Global Ports Investments PLC has published its interim condensed unaudited consolidated financial information and operating results for the six-month period ended 30 June 2022.
The Group’s consolidated marine container throughput declined by 22.6% year-on-year to 611 thousand TEU reflecting the market trends, Global Ports said in a statement.
Consolidated marine bulk throughput dropped by 53.5% year-on-year to 1.2 mn tons on the back of the strategic decision to cease coal handling at VSC in 2021 to drive more profitable container volume growth.
The Group’s revenue increased by 18.2% to $271.6 mn, and gross profit adjusted for impairment by 28.8% to $129.9 mn.
Adjusted EBITDA grew by 28.0% to $145.6 mn, delivering an adjusted EBITDA margin increase of 410 basis points to 53.6%.

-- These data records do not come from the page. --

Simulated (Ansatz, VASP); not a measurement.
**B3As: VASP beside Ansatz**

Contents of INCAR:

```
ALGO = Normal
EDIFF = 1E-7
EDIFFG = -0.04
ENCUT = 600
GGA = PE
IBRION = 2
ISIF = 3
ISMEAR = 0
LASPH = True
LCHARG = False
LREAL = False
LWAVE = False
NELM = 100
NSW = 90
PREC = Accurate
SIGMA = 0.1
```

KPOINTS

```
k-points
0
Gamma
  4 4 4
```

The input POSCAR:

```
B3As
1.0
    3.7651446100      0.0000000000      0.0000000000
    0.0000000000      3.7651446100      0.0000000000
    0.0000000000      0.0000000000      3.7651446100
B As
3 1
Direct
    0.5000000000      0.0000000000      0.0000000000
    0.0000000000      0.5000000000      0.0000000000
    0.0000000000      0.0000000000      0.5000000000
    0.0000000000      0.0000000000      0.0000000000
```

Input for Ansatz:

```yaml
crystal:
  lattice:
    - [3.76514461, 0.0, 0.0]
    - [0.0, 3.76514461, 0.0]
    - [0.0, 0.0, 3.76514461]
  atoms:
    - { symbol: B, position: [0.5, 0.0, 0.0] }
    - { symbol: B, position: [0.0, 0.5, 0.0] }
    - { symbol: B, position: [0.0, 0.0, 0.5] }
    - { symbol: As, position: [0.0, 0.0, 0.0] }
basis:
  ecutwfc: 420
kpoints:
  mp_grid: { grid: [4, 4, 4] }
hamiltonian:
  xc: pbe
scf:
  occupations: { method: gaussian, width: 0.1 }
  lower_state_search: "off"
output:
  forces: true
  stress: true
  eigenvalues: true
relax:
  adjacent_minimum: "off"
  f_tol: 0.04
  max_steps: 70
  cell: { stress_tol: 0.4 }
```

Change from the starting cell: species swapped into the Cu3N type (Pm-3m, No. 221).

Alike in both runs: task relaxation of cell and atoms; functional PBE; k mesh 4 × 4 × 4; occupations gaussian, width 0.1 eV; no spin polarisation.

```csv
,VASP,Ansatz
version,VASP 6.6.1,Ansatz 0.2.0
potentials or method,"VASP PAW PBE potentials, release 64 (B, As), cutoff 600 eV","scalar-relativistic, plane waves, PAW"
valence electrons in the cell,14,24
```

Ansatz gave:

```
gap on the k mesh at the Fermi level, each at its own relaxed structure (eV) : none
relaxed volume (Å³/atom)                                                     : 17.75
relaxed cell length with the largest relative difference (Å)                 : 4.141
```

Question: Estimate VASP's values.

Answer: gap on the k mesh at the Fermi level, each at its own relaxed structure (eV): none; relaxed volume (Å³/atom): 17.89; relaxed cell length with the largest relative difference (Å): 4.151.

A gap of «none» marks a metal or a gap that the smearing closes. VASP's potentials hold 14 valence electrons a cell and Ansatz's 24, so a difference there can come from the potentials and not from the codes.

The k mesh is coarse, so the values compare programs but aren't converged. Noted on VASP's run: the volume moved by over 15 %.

The Group recorded a loss for the period of $400.7 mn due to an impairment of $521.1 mn. Free cash flow grew by 145.9% to $151.3 mn.
Net debt is down by $67.4 mn and net debt to LTM Adjusted EBITDA reduced to 1.5x (-0.5x compared to 31 December 2021).
‘After a strong start of the year, an increase of geopolitical tensions resulted in significant deterioration of the Russian container market conditions, including: sanctions introduced by other countries; increased volatility of financial markets and Russian Rouble; a significantly increased level of economic uncertainty; suspension of operations by container shipping lines and certain beneficial cargo owners; disruption of container supply chains and de-containerisation of export,’ the Group commented.
‘As a result, the container business of the Group in the North-West of Russia significantly reduced, while container market in the Far East of Russia remained stronger as less dependent on European container hubs and more consumer and humanitarian goods oriented’.
‘Availability of well invested multipurpose terminals in two basins allowed the Group to partially mitigate negative markets trends. That became possible due to multiple factors: the growth of non-container business in the North-West as well as due to solid unit pricing driven by growing share of higher priced Far Eastern operations, one-off significant increase of container storage time, client and cargo mix change’.